The New York State Department of Health (NYSDH) recently proposed new cannabinoid hemp regulationwhich establishes requirements for licensure for extraction and manufacturing, as well as the sale of hemp-derived cannabidiol (CBD) products. As it did with proposed legislation in Kentucky, the Council for Responsible Nutrition (CRN; Washington, D.C.) has issued comments to the NYSDH, proposing revisions to the language that are more consistent with federal law, and prevents a patchwork of state laws.
Among the revisions suggested by CRN are more detailed definitions that offer clarity and are consistent with the 2018 Farm Bill. For example, CRN asks that the NYSDH, in line with the 2018 Farm Bill, define hemp-derived CBD as containing no more than 0.3% THC by dry weight. NYSDH fails to make this distinction throughout its proposed regulation. In its definition of “Broad spectrum,” NYSHD writes: “Broad spectrum means a concentrate extracted from hemp containing multiple cannabinoids, but where all Δ9-Tetrahydrocannabinol (THC) has been removed.”

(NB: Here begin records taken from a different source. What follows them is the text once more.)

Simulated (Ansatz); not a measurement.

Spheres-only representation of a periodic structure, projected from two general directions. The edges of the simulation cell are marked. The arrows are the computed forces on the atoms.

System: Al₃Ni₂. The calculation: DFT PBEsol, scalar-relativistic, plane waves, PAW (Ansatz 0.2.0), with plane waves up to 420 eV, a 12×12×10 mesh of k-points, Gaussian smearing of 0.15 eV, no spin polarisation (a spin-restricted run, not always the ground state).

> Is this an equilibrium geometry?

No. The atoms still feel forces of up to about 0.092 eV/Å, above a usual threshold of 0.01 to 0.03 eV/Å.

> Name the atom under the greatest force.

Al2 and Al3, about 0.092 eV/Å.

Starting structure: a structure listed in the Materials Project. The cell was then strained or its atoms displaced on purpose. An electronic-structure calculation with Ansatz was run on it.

CRN asks that the definition be revised to: “Broad spectrum means an extract from hemp containing multiple cannabinoids, but where all Δ9-Tetrahydrocannabinol (THC) has been removed to non-detectable levels to be in compliance with the United States Department of Agriculture 0.3% THC limit for raw flower and finished products.”
Similarly, NYSDH defined “hemp extract” to mean “all derivatives, extracts, cannabinoids, isomers, acids, salts of isomers derived from hemp and used for human consumption, with a Δ9-Tetrahydrocannabinol concentration of not more than an amount determined by the department.”
Again, CRN asks that NYSDH include the 0.3% THC threshold with the following revision: “Hemp extract means any derivative, extract, cannabinoid, isomer, acid, salt of isomer derived from hemp and used for human consumption, with a Δ9-Tetrahydrocannabinol. concentration of not more than an amount determined by the department, provided the amount is not less than 0.3% on a dry weight basis.”
The rationale for this inclusion is that the threshold of 0.3% is set by the 2018 Farm Bill and consistent with federal law, and prevents the state from setting a lower threshold which would create a burdensome patchwork of regulations. This is important because as more states issue their own regulation to make up for a lack of federal regulation, it would hurt industry if manufacturers and extractors had to meet different requirements throughout the nation. This would be expensive for business owners, and would create less choice for consumers as brand owners avoid commerce with certain jurisdictions.
CRN hopes that states deviate as little as possible from the federal frameworks established in the 2018 Farm Bill, the Dietary Supplement Health and Education Act of 1994 as well as the Federal Food, Drug & Cosmetic Act so that there is a seamless transition to inevitable federal regulation. CRN hopes this will be accomplished through legislation, specifically, H.R. 8179, the Hemp and Hemp-Derived CBD Consumer Protection and Market Stabilization Act of 2020.
As it advocates for this important piece of legislation and more consistent regulation between states, CRN has recently expressed frustration with the U.S. Food and Drug Administration (FDA) for a complete lack of progress in developing a regulatory pathway for hemp-derived CBD. For example, a recent notice issued by the Agency expressed a need for better data, so that they may better understand the use and safety of CBD products. CRN argues that FDA’s quest for information on these products does not have to preclude federal regulation in the meantime.
“[The notice] tries to excuse the agency’s inaction by decrying a lack of data — even as FDA has blocked the New Dietary Ingredient (NDI) route for CBD supplements by declining to review them, and done little that might incentivize data to be presented or invested in research of its own,” says Steve Mister, president and CEO of CRN, in a statement. “But more troubling is that FDA’s essay on data quality misses the point entirely – and fundamentally misunderstands how DSHEA works. As a botanical, under DSHEA, the presumption in the law actually runs the other way. Put plainly, consumers should have access to CBD dietary supplement products absent some reason shown why they should not. FDA could fix this problem today by exercising authority it is clearly given in the law, and immediately enforcing the full array of FDA dietary supplement regulations on the CBD dietary supplement industry.”